Before the war, residents of al-Latamna in the northern Hama countryside would use caves as cool sitting rooms during the summer, or for storing food and supplies.
After FSA-affiliated rebels took over al-Latamna at the beginning of the revolution, and the regime began to target the area first with artillery and then warplanes, residents made caves suitable for daily living and moved underground. “Every family that stayed put in the city came to own a cave of its own,” Mahmoud al-Hamawi, a citizen journalist located al-Latamna, tells Syria Direct's Futun a-Sheikh.
Residents outfit their caves with household furniture and water wells. As for those who continue to live in their houses, “they go back and forth between the cave and their home, moving with the sounds of warplanes in the sky.”
Q: When did the idea catch on to use caves to live in?
Before the revolution, most of the Hama countryside, and specifically al-Latamna, has a small number of caves. They weren't particularly important before; some families used them as sitting rooms in the summer, considering they're chilly, or used them as storehouses for extra household goods.
After the bombing began, people who owned these caves outfitted them [for living] and gathered inside, large groups as once, during the bombings. As time passed, and the regime began to use warplanes, people dug out additional caves and fixed them up. Every family that stayed put in the city came to own a cave of its own.”
Q: How do you make a cave suitable for living?

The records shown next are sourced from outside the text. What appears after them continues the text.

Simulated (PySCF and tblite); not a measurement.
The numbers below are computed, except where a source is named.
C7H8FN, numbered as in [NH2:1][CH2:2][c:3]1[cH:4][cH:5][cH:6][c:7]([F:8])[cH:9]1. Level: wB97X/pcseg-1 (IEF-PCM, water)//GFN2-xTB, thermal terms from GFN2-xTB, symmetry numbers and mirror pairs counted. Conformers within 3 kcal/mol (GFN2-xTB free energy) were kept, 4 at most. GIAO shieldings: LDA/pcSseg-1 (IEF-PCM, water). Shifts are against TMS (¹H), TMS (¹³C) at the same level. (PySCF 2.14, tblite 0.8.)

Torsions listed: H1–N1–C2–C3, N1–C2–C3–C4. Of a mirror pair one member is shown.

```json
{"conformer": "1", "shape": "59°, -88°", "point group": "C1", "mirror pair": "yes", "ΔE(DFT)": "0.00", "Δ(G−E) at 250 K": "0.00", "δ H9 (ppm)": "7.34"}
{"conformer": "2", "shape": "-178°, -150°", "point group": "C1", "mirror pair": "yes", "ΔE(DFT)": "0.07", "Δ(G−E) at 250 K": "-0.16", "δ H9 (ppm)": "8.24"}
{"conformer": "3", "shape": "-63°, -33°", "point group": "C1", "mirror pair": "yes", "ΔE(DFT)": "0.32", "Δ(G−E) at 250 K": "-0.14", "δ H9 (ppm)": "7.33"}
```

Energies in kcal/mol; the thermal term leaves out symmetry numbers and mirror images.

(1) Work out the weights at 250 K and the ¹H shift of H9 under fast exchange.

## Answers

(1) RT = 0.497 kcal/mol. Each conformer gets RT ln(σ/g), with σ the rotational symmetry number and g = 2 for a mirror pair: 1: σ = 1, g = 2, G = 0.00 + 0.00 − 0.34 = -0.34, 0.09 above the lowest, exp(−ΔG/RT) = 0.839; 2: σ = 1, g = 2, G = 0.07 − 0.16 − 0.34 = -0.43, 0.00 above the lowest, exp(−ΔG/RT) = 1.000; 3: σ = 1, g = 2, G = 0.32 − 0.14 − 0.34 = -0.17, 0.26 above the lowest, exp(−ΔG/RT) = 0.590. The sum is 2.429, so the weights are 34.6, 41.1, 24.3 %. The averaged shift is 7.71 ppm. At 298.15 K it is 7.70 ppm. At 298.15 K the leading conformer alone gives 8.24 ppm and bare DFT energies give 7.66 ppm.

After digging out the cave, a family moves some of its furniture inside. Recently, people began signing up for electricity. Someone buys a diesel generator and his [cave neighbors] will 'subscribe' in order to use the electricity. People pay for electricity by the hour. My family and I pay SP5,000 [$27.00] a month to secure electricity four hours a day.
Some people have not outfitted their caves for living. So they go back and forth between the cave and their home, moving with the sounds of warplanes in the sky.